NSSL researchers lead project to evaluate experimental flash flood products

Flooded roads in Oklahoma
Flooded roads in Oklahoma

A research team from NSSL is leading the NOAA Hazardous Weather Testbed – Hydro 2014 (HWT-hydro) project from July 7 – Aug. 1 to evaluate and improve experimental products used by the NOAA National Weather Service to issue flash flood watches and warnings.  Participants include NOAA scientists, technology developers, and operational forecasters.

HWT-hydro will coordinate operations with the 2nd annual Flash Flood and Intense Rainfall experiment (FFaIR) at the NOAA/NWS Weather Prediction Center (WPC) to simulate the collaboration that occurs between the National Weather Service’s national centers, river forecast centers, and local forecast offices during flash flood events.

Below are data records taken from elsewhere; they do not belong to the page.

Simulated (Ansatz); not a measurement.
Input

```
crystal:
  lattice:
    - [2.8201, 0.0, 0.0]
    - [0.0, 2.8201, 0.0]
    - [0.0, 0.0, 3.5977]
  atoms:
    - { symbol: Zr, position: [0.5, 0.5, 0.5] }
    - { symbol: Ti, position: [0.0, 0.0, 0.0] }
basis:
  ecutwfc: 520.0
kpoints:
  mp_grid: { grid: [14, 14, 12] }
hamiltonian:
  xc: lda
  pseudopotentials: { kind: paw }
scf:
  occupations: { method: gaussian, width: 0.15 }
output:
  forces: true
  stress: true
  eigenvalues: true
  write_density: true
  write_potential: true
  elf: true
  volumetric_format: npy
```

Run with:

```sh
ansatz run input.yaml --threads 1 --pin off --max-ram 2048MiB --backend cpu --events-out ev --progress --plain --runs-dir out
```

HWT-hydro and FFaIR will simulate the real-time workflow from WPC 6-24 hour forecast and guidance products to experimental flash flood watches and warnings issued in the 0-6 hour period. The HWT-hydro team will shift its area of responsibility on a daily basis to where heavy precipitation events and associated flash flooding is anticipated.

The specific goals of HWT-hydro 2014 are:

    – Evaluate the operational utility of experimental observations of flash flooding from local storm reports, mPING (meteorological Phenomena Identification Near the Ground) citizen scientist reports, Severe Hazards Analysis and Verification Experiment (SHAVE) targeted observations from the public, and USGS streamflow observations for product validation

    – Evaluate the relative skill of experimental flash flood monitoring and short-term prediction tools from NSSL’s Multiple Radar – Multiple Sensor (MRMS) system, and Flooded Locations And Simulated Hydrographs (FLASH) modeling network

    – Determine the benefit of increasing lead time (vs. potential loss in spatial accuracy and magnitude) through the use of the High Resolution Rapid Refresh (HRRR) 0-6 hr precip forecasts as input to FLASH

    – Explore the utility of experimental flash flood watches and warnings that communicate the probability of occurrence and the magnitude of the event

    – Employ human factors research methods to determine “best practices” for using flash flood prediction tools in experimental watches/warning and optimizing their displays in AWIPS2

    – Enhance collaboration across testbeds, and between the operational forecasting, research, and academic communities on the forecast challenges associated with short-term flash flood forecasting.

Researchers will collect feedback from NWS operational forecasters through comments during their shifts, live blogging, electronic surveys, and de-briefings. NWS feedback is critical for future development and eventual implementation of new applications, displays, and product concepts into AWIPS2 and other operational systems.
HWT-hydro 2014 provides a real-time environment to rapidly test the latest observational and modeling capabilities so they may be improved and optimized for transition to operational decision-making in the National Weather Service.